Solves the inverse geodesic problem of finding the length and azimuths of the shortest geodesic between points specified by lat_a, lon_a, lat_b, lon_b on an ellipsoid. Keep \(|f| <= 1/50\) for full double precision accuracy.

Examples

“Surface distance”

Find the surface distance sAB (i.e. great circle distance) between two positions A and B. The heights of A and B are ignored, i.e. if they don’t have zero height, we seek the distance between the points that are at the surface of the Earth, directly above/below A and B. Use Earth radius 6371e3 m. Compare the results with exact calculations for the WGS-84 ellipsoid.
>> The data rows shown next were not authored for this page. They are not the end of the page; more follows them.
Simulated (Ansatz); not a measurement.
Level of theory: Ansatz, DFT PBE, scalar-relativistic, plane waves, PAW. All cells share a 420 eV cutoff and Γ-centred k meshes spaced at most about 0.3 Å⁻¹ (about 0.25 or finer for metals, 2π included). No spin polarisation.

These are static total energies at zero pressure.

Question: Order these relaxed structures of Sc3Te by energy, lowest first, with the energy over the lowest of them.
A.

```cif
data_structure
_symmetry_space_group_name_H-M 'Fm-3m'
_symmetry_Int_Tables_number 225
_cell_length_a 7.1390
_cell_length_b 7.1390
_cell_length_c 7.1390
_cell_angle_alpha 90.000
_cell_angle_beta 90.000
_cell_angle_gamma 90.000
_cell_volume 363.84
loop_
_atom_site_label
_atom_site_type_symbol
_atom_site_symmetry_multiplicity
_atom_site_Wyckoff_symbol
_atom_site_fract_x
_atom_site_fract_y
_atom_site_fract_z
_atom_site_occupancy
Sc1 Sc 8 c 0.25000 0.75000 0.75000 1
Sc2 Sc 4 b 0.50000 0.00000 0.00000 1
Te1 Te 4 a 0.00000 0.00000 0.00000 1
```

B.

In geodesy this is known as “The second geodetic problem” or “The inverse geodetic problem” for a sphere/ellipsoid.

Solution for a sphere:
>>> import numpy as np
>>> from karney.geodesic import rad, sphere_distance_rad, distance

>>> latlon_a = (88, 0)
>>> latlon_b = (89, -170)
>>> latlons = latlon_a + latlon_b
>>> r_Earth = 6371e3  # m, mean Earth radius
>>> s_AB = sphere_distance_rad(*rad(latlons))[0]*r_Earth
>>> s_AB = distance(*latlons, a=r_Earth, f=0, degrees=True)[0] # or alternatively

>>> "Ex5: Great circle = {:5.2f} km".format(s_AB / 1000)
'Ex5: Great circle = 332.46 km'
Exact solution for the WGS84 ellipsoid:
>>> s_12, azi1, azi2 = distance(*latlons, degrees=True)
>>> "Ellipsoidal distance = {:5.2f} km".format(s_12 / 1000)
'Ellipsoidal distance = 333.95 km'

See also

sphere_distance_rad, reckon